Back To The Desk
By Robert Lynd
There is something peculiarly restful in returning to work after a holiday. After the rigours of doing nothing for a month, how peaceful it seems to be sitting once more before a desk in an armchair!
The first thing I do when I return to work after a holiday is to have breakfast sent up to me in bed. How different from all those miseries of early rising which are almost inseparable from a holiday! It may be retorted that it is perfectly easy to have one’s breakfast in bed in any seaside hotel in England; but the fact is, when I am on holiday, my conscience will not permit this. If I lay late in bed at the seaside, I should feel that I was wasting the best part of the day. In London, I am thankful to say, there is no such thing as a best part of the day – or, if there is, it occurs at a much later hour than at the seaside.

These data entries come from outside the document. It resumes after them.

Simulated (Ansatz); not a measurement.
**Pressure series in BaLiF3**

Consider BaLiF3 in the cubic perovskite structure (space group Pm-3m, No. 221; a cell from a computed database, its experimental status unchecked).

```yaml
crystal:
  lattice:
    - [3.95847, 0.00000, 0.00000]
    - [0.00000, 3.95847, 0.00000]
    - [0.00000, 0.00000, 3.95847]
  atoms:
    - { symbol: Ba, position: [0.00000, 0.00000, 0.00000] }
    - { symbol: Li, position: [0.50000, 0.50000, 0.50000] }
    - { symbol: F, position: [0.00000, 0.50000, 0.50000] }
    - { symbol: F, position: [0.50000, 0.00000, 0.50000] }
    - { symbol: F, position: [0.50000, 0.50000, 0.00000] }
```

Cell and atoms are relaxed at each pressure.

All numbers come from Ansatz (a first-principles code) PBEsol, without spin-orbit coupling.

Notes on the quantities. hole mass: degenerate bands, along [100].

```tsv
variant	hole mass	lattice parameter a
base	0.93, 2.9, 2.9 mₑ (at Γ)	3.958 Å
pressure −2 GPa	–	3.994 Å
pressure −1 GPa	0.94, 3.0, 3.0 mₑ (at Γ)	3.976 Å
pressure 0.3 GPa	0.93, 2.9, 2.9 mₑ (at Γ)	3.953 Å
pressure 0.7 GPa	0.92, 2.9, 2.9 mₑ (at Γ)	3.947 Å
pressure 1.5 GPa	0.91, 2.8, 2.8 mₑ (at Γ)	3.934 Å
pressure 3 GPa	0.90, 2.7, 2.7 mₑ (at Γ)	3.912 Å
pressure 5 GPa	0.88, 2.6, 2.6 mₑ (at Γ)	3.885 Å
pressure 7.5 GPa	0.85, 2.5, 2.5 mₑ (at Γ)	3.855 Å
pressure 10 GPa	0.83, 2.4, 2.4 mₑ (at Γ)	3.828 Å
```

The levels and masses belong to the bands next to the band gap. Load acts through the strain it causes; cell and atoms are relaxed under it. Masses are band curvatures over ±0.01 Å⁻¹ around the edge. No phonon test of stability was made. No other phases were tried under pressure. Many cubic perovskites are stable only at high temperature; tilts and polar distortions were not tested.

Apart from this, the hotel breakfast is a much more formidable affair than breakfast at home. The menu which the waiter hands you is an invitation to gluttony before you are quite awake. If you were in full possession of your senses you would wave the thing away and ask for a kipper or a boiled egg. As it is, your will is so weak as a result of the effects of early rising that you yield to temptation and go through a breakfast that would satisfy a heavyweight after a week’s fasting.
From that point on, your troubles multiply. After breakfast, since you are on holiday, you cannot sit down in a chair, like a rational being, and work or otherwise enjoy yourself. Some demon inside you drives you out into the open air. The best view of the bay may be from a chair in a window of your hotel; but, when on a holiday, you cannot help believing that it is round the corner, and you set out for it, however steep the local hills may be. The bay was certainly extraordinarily beautiful, with white sails moving across its ruffled surface under the sun, but, as I trudged along its coast road on foot, I could not help wishing at times that some less strenuous form of exercise than walking had been discovered.
Golf is an innocent-looking game; but I must say that if I felt as exhausted after a day’s work in the office as I did after a day’s golf in Cornwall I should denounce my employers as tyrants. I think the most exhausting part of golf, perhaps, is the stooping required to take the balls out of the hole. And the dreadful thing is that, when once one has begun, one cannot stop playing. There is no hope of relief except in a return to work.
Yet there was plenty to occupy an indolent man, if one had had the strength of character to be indolent. There were buzzards mewing overhead and a raven croaking, but who with a wild and never-to-be-fulfilled dream of getting on to the first green in one has time to pay much attention to buzzards and ravens?
I used to be able to take a restful holiday when I was young, but, now that I am middle-aged and believe in the virtue of fresh air and exercise and all that sort of thing, I can no more take a restful holiday than I could fly the Atlantic.
Now that I am back at work, I am beginning to feel much better. I am borne lazily from place to place on the top of a bus instead of working like a navvy in pursuit of a small white ball. I can watch the pink clouds above the setting sun from the office window without regarding them as an invitation to take yet another unnecessary walk. I can do all my work sitting and even with my feet on the table. The only muscles that I need exercise are the muscles of my fingers and my wrist as I guide the pencil across the paper; and a great golfer or oarsman would think nothing of this. A lift is provided to save me from the drudgery of climbing, so common on a holiday. I can go home in the evening and not budge out of the house again till bedtime with a perfectly clear conscience.
Who can deny that there is much to be said for the working life? To have escaped from the tyranny of fresh air and exercise – is not this, perhaps, to have gained something? Once more I am my own master – more or less. More, at least, than during any holiday I have had for years.